Students Play a Key Role in Reimagining UCT’s Future

The University of Cape Town’s (UCT) Students’ Representative Council (SRC) and the University of the Future (UoF) Steering Committee hosted a co-create challenge event on Friday, 8 September in the Sarah Baartman Hall. This served as an opportunity for stakeholders to share their vision for and insights of the university. Former UCT SRC chairperson and award-winning author Dr Sizwe Mpofu-Walsh was the keynote speaker.

Programme director, Tebogo Mabusela, welcomed and congratulated the attendees for taking a step toward ensuring the future of UCT is one where students’ voices are heard and accounted for. Mabusela is the chairperson of the Association of Black Securities and Investment Professionals, UCT’s student chapter.

First to address the event was the treasurer general of the UCT SRC, Bhongolethu Tembe, who emphasised the power of collaboration and unity in shaping UCT’s future. He posed thought-provoking questions about student debt and financial sustainability, suggesting that a proactive approach through alumni donations could be a key solution.

“As a treasurer, one of the first questions I ask is: How does the UoF deal with student debt while maintaining financial sustainability? One of the many answers that came to my mind was simply through alumni donations,” Tembe said.

Just imagine the power of the individual in a collective. So, a simple example I can give is [to] imagine all [students] here were to leave the UCT space, and once we are now in a financially sound position as individuals, we just committed to donate R1 000 … to our institution [every month]. Now what could that do to students’ debt after just one year?” he continued.

Next, Professor Salome Maswime, the head of the UoF steering committee, presented the pivotal points that will guide the UoF’s impact and what can be expected. She emphasised the need for continuous improvement, even in a university as renowned as UCT.

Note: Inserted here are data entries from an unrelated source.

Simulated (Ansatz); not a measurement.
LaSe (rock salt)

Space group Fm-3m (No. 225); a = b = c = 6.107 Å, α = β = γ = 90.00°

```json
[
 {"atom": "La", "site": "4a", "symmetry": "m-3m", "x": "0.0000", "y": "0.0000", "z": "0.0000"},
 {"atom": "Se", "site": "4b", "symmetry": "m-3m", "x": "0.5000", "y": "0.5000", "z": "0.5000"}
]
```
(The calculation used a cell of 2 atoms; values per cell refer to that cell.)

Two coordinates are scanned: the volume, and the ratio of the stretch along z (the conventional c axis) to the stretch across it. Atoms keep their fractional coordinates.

“Our vision for the UoF is creating an enabling environment to unleash human potential for a fair and just society. There is a demand and [pressing] need to increase access to higher education. Education should be a human right.”

She added: “The UoF campus needs to be a smart space and place, inclusive for all. We need to think about how people get through the campus; the mobility of the spaces and places.”

Reimagining UCT together

Dr Mpofu-Walsh elaborated on the power of the African continent and the importance of the UoF in an African context. The former UCT SRC chairperson congratulated the UoF steering committee and the SRC leadership for hosting the co-create challenge event.


Thanks for the invitation to collectively rebuild, reimagine, and rediscover our university,” he said as he got his keynote address under way.

He reflected on the initiative’s significance, drawing parallels with the ancient city of Carthage, which was known for its legacy of learning.

“In the third century BC, there was a glistening African City on the northern tip of our continent, which was renowned for its powers in maritime efficiency, in the strategy of war-making, in its capacity for trade, but most importantly, it was known down the centuries as one of the world’s great seats of ancient learning: Carthage,” he said.

There is no way Carthage can be rebuilt if we are still trying to figure out how to open the doors of this university to those who are good enough to be here but don’t have access to the resources needed. Surely the university of the future in 2034 when you are invited back to speak will not still be grappling with that perennial challenge.

“We can’t set our sights on being a leader on the continent and a leader in the world if this university is not producing the minds, the ingenuity, and the wisdom to overturn the same problems that keep rearing their heads time and again in our country. The university of the future will be one that produces the minds that can get us out of this malaise.”

He continued: “Should we rebuild Carthage, what would that mean as we consider a new era for this crucial institution on our continent and in our world?”

The award-winning author drew a correlation between the success of ancient Carthage and how that civilisation overcame much adversity to rise and become a prosperous nation. He outlined the need for change to happen and that it needs to come from places and spaces that the UoF project is enabled to produce.

“A university of the future will be able to find a way to surmount that central social problem and the minds of that university will find the paths, the roots, the strategies, the policies, the legislative framework, economic policies, the technologies, the engineering designs, the code, and the technological philosophy that will overturn that [which] no generation before has been able to overturn.”